By some estimates, 40 per cent of Indian soldiers serving in the British army were Muslim, which would have created increased opportunity for interfaith friendships like the one portrayed in the novel. In 2017, the Forgotten Heroes 14-19 Foundation in the UK shed light on the crucial contribution of Muslim soldiers in the making of modern Europe. These soldiers shared folk songs and herbal remedies with their comrades across lines of race, nationality, language and faith. Bholanath and Khudabaksh are a light-hearted manifestation of a reality that is underreported. The religions of the men in the trenches were strengthening and galvanising forces, as are for the two heroes who use these to process inexplicable events—in some ways, the absurdness of a hot-air balloon mission draws attention to the senselessness of the carnage.
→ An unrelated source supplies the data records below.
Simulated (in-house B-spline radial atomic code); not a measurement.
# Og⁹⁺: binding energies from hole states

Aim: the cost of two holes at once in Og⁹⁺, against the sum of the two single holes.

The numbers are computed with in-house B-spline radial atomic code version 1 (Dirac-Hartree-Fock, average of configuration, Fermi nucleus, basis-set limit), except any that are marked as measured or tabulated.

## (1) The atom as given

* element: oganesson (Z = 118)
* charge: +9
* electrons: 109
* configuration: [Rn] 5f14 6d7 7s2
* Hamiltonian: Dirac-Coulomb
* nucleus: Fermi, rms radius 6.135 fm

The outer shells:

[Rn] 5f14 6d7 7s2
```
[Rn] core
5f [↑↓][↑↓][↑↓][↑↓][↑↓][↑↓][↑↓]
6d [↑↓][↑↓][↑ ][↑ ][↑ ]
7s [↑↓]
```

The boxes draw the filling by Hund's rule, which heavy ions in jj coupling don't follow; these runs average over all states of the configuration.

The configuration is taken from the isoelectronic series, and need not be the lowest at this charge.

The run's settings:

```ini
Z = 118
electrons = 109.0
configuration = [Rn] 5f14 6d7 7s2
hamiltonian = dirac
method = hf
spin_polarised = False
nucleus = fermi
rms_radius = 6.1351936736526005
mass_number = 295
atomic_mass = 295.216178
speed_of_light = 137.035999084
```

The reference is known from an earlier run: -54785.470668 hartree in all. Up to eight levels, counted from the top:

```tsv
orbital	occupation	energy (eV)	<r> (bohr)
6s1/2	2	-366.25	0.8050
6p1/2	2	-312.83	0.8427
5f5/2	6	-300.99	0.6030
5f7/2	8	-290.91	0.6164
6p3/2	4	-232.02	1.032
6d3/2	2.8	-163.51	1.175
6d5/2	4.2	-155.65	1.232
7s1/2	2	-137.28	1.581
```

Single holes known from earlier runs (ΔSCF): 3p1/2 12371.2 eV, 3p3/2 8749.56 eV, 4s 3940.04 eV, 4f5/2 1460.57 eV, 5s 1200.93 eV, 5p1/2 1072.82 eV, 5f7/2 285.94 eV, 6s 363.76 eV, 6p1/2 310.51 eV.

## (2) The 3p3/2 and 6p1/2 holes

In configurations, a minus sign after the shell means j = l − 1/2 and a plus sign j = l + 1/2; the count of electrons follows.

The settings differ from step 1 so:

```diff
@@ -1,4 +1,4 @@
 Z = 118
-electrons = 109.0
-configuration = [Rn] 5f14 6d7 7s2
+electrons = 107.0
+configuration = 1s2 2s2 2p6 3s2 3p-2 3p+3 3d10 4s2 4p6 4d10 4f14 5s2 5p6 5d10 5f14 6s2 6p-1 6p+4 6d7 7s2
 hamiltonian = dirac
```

Based in Westerville, Ohio, Majmudar has been a WWI buff for years. When asked about the importance of religion in a war story, he brings up a famous saying that is believed to have been coined during WWI: “There are no atheists in the trenches.” He recalls the extant photographs of priests in white robes offering blessings to regiments before they entered the trenches or charged into machine-gun fire. Since time immemorial, he says, religion has quelled, to varying degrees, the terror of death.
In 2010, Majmudar had just finished writing a very different odyssey—his first novel, Partitions (2011), which followed Sikh, Muslim and Hindu characters in the forced, bloody migration of 1947. Immediately after completing that novel, he worked on this diametrically opposite project—an exercise which was partly an attempt to test his creative range and partly a desire for a change of mood from the harrowing darkness of Partitions. The reader’s first exposure to the story’s levitous approach is in Soar’s chapter titles such as ‘Good-For-Nothings’, ‘In Search of the Balloon’ and ‘Some Serious Cheering Up’. He chose humour as a vehicle for a narrative about war and suffering because he believes that levity can sometimes reveal aspects of reality that seriousness cannot. He explains, “Life contains both elements, often together or closely juxtaposed, as in a Shakespeare play. Many books try to stay entirely lighthearted or entirely dark, but that is not reality.” The blend of horror and amusement, comic camaraderie and necessary interdependence in his novel stems from the sense that “pure seriousness cannot reveal the fundamentally mixed nature of human experience”.
I am very interested in the differences between group interactions and individual interactions: how a mob of people can commit an act of violence, in public with the anonymity of numbers, that a single individual would not feel capable of doing even in private,” says Amit Majumdar
Traditional odysseys will often feature heroes with exceptional intelligence, grit or skill that will determine the course of a larger narrative, but the comedic heroes of Soar are footsoldiers who have only their ordinary selves to offer and who will change little except as part of their squadron. Pointing out that comic journeys such as Don Quixote have always existed, Majmudar says he chose protagonists who are “slightly simple and rather bewildered by the warfare and hatred they encounter in this European hellscape” to achieve a “poignant and sweet” effect.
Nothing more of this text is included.